This is always a fun experience to behold. For one, you experience that invisible wall for seeing complete cloud coverage in one direction, while zero cloud coverage in another--without any gradual smoothing between the two, as if somebody put a giant glass bottle around the clouds and I was actually trapped inside with it. (Fears of crashing through proved unfounded.) Again, you get that cool tone of color as you drive.

Finally, once you get out from the range of under the doom cloud wall, you get that weird 'dystopia' effect--the one where, as you look ahead, things look like early spring: bright, cheery, full of hope; while as you look behind, all you see is the dark, forlorn clouds that you had just left, almost as the sky looks over a destroyed metropolis. (Is it just me, or is it weird that in sci-fi movies, dystopias are in a constant state of rain/heavy cloud coverage? As if to say after complete destruction of a city, they could never have a bright sunny day to take the kids to the park...)

Finally, I get to work, and it was like I woke from a dream. Absolutely no cloud that I could see, save a few whiter clouds to the south. This, of course, makes it all the more strange that I had encountered no rain on my entire drive, but got inside my work building just in time for the rain to come here.

Anyways, that was my adventure today with weather. In case anyone is interested, the computer still is dead and is not looking good for me. On the other hand, I came up with some interesting plot points for NaNoWriMo.

Oh, and yes, it's Final Fantasy Friday--week three in a row. Tackling soundtracks from FFX and FFXII mostly today.

Thursday, October 15, 2009

The Power of Music

In yesterday's post, I commented on how I had a rough start to the day based off of the fact that I was roused from sleep by one of the most dreckful songs the 80's had the gall to produce. This was sandwiched between other irks, such as an unworkable computer (looking all the more to be a dead computer now) and a dead stop to my NaNoWriMo story idea.

Neither of the two latter situations have remedied themselves; yet, I'm in a much better mood today? Why could this be the case? By an improvement in the third variable--music.

Yesterday, I couldn't get that blasted "Werewolves of London" song out of my head. Today, I woke to Elton John--granted, not a first-string choice of voices to come to consciousness over. Yet, it was one of his better songs ("Somebody save my life tonight") and I actually laid there to listen to it... until my wife reached over me and shut it off. I thought she was an Elton John fan...

Anyways, after this, I grabbed a mix MP3 CD of musicals and proceeded to listen to the Broadway recording of "West Side Story" on my way to work. Haven't heard it in forever, and I don't think I've really liked it more than I do right now (for some unknown reason). Needless to say, I'm all smiles today.
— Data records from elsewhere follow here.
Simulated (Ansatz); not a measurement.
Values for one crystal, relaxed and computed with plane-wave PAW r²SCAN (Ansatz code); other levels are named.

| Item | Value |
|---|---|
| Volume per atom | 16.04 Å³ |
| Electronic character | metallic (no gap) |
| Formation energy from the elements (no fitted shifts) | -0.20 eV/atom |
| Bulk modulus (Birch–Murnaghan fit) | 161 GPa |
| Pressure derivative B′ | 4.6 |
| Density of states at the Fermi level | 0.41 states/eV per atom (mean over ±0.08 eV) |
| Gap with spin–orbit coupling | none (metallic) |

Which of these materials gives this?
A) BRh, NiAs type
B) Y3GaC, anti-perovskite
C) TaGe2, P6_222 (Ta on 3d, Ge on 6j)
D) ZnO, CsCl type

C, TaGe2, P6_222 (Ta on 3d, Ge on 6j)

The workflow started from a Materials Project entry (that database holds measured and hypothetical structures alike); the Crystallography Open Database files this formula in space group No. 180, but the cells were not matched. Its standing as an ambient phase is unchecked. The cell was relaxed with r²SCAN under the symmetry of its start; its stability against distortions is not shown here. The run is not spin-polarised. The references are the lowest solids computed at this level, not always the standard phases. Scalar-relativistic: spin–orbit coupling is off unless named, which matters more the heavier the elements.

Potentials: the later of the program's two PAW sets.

Amazing what a morning choice of music can do to a person, huh?

Wednesday, October 14, 2009

Computers just make my day...

Can you pick up on the sarcasm? I hope so, cause I intended it to be that way...

This has not started off to be a good day. First, late last night, before I went to bed, I started to seriously question my plot for NaNoWriMo--coming up against some legitimate issues with central points to the plot. Not just plot holes or contradictions--Real, serious issues, such as 'Ok, what do we do now?' To wit: I don't have an answer.

So, that wasn't a good mood to be in. This morning, I wake up to the radio going off (as usual, nothing unusual there). However, one of the most annoying songs that was spawned from the 80's (and that's a VERY high bar to jump) was the song that had roused me from my sleep. "Werewolves of London". Specifically, it came on right at the chorus. My eyes weren't even open yet and already I was rolling them. Needless to say, my radio did not deserve the fierce slap it received at that juncture.

So, how can we cap off such a wonderful trifecta of bad-day-iness? How about a complete computer failure?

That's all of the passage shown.